54. Until recently, Georgia was regarded as an example in the region for its capacity to reform and its willingness to co-operate with the Council of Europe in honouring its membership obligations and commitments. What set Georgia apart and what made it an example was its clear willingness to engage in an open and constructive dialogue, in order to ensure that its policies and reforms adhered to the highest European standards and norms.
55. Sadly, and to our regret, recent developments have raised serious questions about the country’s willingness to honour its membership obligations and accession commitments to the Council of Europe. Constructive co-operation and dialogue have been replaced by harsh and uncompromising rhetoric and attacks on anyone that expresses concern or dissent about policies implemented by the authorities. Progress has been replaced by backsliding.

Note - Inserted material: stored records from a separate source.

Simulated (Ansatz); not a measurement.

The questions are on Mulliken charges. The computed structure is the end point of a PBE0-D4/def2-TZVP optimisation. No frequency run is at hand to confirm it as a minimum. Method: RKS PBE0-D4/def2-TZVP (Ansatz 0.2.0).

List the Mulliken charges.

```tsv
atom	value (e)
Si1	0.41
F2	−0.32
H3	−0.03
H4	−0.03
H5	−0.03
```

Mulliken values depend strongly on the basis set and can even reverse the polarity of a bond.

56. The Law on transparency of foreign influence, as well as the manner in which it was adopted are in clear violation of European democratic and human rights standards, as well as the obligations and commitments of Georgia to the Council of Europe. This law has nothing to do with transparency – for which a comprehensive legal framework is already existing in Georgia – or with preventing malicious covert foreign interference. Rather, it is clearly aimed at establishing political control over civil society and the media. The law should be repealed in its entirety without further delay.
57. The demonstrations and reaction of the Georgian society to the introduction of the Law on transparency of foreign influence underscore the high expectations and commitment of citizens to the country’s democratic consolidation and further Euro-Atlantic integration. We therefore remain convinced and hopeful about Georgia’s proven capacity to overcome the challenges, no matter how profound, on its path.
58. A clear and simple question should therefore be asked to the current authorities: are they still committed to the country’s democratic consolidation and further European integration? If affirmative, are they ready and willing to honour the country’s membership and accession commitments to the Council of Europe?
59. From our side we reiterate the commitment of the Assembly to co-operation and constructive dialogue. But valid concerns expressed about the direction of Georgia’s democratic development need to be addressed openly and constructively. Confrontation needs to be replaced by co-operation and dialogue.
60. The adoption of the Law on transparency of foreign influence and the developments surrounding it cannot be seen separate from the upcoming parliamentary elections in Georgia. It is clear that these developments will have a major impact on the electoral environment and process, as well as the manner in which the fairness and legitimacy of these elections, and their outcome, will be perceived by the stakeholders and Georgian electorate.
61. Given the importance of the next elections, and the need for them to accepted and legitimate it will be important for the Assembly to deploy as large observation delegation as possible in the framework of an international election observation mission.
62. We intend to participate actively in the observation of the elections and will return to the country immediately after their conclusions in the framework of the preparation of our next report on the honouring of obligations and commitments by Georgia to the Council of Europe.